While the Environmental Protection Agency remains tight-lipped on its proposed rule for coal ash, the agency has released action plans by 20 electric utility facilities with 70 coal ash impoundments, outlining safety measures planned or underway for the impoundments.
The action plans are in response to EPA’s May 2010 final assessment reports on the structural integrity of the impoundments. EPA released its first batch of plans, for 15 utilities, on Feb. 11.
|An earth mover works to control the coal ash sludge from the 2008 spill in Kingston, TN.|
The reports follow EPA’s assessments of structural integrity at the nation’s coal ash waste impoundments in the wake of the catastrophic 2008 spill of more than 5 million cubic yards of coal ash at a Tennessee Valley Authority impoundment. After the spill, EPA began overseeing the cleanup and initiated nationwide assessments, including on-site inspections.
Assessments and Ratings
Last year, EPA completed assessments for 60 impoundments that were considered at high risk of causing harm if they were to fail.
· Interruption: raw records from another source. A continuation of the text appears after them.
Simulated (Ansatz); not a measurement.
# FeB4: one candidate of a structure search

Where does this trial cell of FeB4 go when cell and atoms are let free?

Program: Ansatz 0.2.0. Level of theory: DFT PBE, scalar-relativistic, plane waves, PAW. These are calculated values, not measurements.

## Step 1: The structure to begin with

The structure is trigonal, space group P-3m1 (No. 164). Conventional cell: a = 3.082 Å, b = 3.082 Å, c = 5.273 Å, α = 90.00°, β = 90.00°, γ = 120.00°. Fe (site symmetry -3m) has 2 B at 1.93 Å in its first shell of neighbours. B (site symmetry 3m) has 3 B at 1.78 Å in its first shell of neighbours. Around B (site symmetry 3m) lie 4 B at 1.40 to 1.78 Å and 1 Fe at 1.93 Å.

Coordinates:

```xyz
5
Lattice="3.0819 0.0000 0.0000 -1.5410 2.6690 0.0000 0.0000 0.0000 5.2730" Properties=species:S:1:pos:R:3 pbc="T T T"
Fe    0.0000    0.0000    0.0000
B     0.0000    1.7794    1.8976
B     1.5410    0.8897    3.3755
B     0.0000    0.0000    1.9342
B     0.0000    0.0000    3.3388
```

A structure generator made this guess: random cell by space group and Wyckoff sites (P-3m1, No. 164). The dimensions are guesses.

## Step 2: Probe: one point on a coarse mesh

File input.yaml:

“EPA is committed to making communities across the country safer places to live,” said Mathy Stanislaus, assistant administrator for EPA’s Office of Solid Waste and Emergency Response. “The information we are releasing today shows that we continue to make progress in our efforts to prevent future coal ash spills.”
The new plans involve 70 impoundments at 20 facilities. EPA also released assessment reports on the structural integrity of an additional 38 coal ash impoundments at 17 facilities across the country.
Of these units, nine received a “poor” rating, because they lacked some required engineering documentation, not because they are unsafe, EPA said in a release. “Based on analysis from the engineers who conducted the assessments, the ratings for these units are likely to improve once the proper documentation is submitted,” the agency added.
None of the units were rated “unsatisfactory.”
Review and Enforcement
The assessment reports were completed by firms under contract to EPA that are experts in the field of dam integrity, according to EPA. Each facility and its state have reviewed a draft of its report for accuracy. The comments on the draft reports are posted on EPA’s website.
EPA says it is working with the facilities “to ensure that the recommendations are implemented in a timely manner. Should facilities fail to take sufficient measures, EPA will take additional action, if circumstances warrant.”
EPA now has 240 facilities with 676 surface impoundments in its database. All have been assessed, are scheduled to be assessed, or do not have units that qualify for assessment because they are closed, do not contain coal combustion residues (CCRs), or are below ground level.
Coal Ash Rules
EPA is still not saying when it might release long-awaited final rules regarding disposal of CCRs by electric utilities. The proposed rule was released a year ago, and the comment period closed Nov. 19 after a series of public hearings.
The measure addresses regulation of fly ash, bottom ash, boiler (coal) slag, and flue gas desulfurization sludge from coal-burning power plants.
The proposed rule outlines two possible approaches to CCR under the Resource Conservation and Recovery Act (RCRA). One would regulate CCRs destined for disposal as special waste and create a comprehensive program of federally enforceable requirements for waste management and disposal. The other would develop standards to manage CCRs as non-hazardous waste and establish performance standards for waste facilities receiving them.
In releasing the impoundment action plans, EPA said only that it was “evaluating more than 450,000 public comments on the proposed rule” and that a target date for a final rule “will be determined, pending a full evaluation of all the information and comments EPA received on the proposal.”